Seven Benefits of Collaborative Divorce Versus Traditional Divorce

Written April 17th, 2012
Categories: Divorce, Divorce Collaborative Law, Uncategorized

People from Jupiter to Wellington are searching for other alternatives to a traditional divorce.  There are many reasons to use the collaborative divorce process if your spouse is willing and your family is a good fit for the process.  The following advantages describe some of the benefits of the collaborative divorce:

1. The process is generally less costly than litigation.  A collaborative divorce does not use competing experts and the parties are not wasting their financial assets by constantly litigating in court;

2. The process is generally less time-consuming.  The collaborative case can frequently be completed within four to six meetings versus six months to two years that a contested case may take to be resolved in Palm Beach County;

3. An atmosphere of cooperation reduces the psychological/emotional stress that accompanies traditional divorces.  The parties set out a contract which contains a set of governing rules as to how the spouses, attorneys, and other professionals and participants interact during a collaborative divorce.  This process minimizes the abrasive conduct that may be present in many traditional cases;

4. Each party has the assistance of an attorney.  In many divorces today, not all parties have the assistance of an attorney to guide them through the process;

5. Each party is a vital part of the settlement team.  Both spouses are treated as critical components of the team which focuses on settlement.  The spouses, the attorneys and the professionals are not adversaries.  All participants are seeking a resolution that meets the needs of the family;

6. The team can focus on settlement without the imminent threat of “going to court”.  The parties and their attorneys sign a participation agreement that states that the spouse and their lawyers will not take their divorce to court.  This contractual clause eliminates tactical bargaining based on threats of litigation; and

7. The spouses control the outcome.  Rather than a judge deciding a family’s parenting and financial futures, the parties themselves negotiate with the assistance of the other participants in the process a Marital Settlement Agreement.  The decision-making power stays with the husband and the wife.

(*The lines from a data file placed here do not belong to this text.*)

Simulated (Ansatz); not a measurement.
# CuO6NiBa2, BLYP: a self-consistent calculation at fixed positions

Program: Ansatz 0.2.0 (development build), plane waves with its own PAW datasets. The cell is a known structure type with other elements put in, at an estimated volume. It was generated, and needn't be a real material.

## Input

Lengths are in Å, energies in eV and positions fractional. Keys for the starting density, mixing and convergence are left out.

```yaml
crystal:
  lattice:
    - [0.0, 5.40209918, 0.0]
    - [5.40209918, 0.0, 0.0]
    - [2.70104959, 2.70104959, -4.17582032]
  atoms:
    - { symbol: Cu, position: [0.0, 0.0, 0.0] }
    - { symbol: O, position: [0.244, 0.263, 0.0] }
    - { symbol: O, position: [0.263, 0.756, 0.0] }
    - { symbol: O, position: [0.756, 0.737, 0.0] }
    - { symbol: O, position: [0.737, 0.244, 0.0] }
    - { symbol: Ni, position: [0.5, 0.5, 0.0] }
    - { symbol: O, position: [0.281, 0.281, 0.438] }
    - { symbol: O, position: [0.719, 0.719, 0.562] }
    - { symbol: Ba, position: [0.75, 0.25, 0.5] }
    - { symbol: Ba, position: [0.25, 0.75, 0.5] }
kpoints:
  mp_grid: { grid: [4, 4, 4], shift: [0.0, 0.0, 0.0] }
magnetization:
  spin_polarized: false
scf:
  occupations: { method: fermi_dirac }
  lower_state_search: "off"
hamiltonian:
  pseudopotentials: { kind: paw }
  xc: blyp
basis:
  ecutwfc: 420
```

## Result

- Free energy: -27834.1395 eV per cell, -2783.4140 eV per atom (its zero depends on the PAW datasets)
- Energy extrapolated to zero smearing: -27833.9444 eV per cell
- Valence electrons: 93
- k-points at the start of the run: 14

The collaborative process focuses on interest-based bargaining.  In a collaborative divorce case, the participants focus on the underlying concerns, needs, and interests of the parties.  The traditional litigation model usually involves position-based bargaining, where each side commits to a position early in the litigation and only thinks of their own position and attaining their own goals, and attaining their own wants and needs, regardless of the impact on their spouse or their children.  Whether you live in West Palm Beach or elsewhere in Palm Beach County, you should consider a collaborative resolution of your divorce or other legal dispute.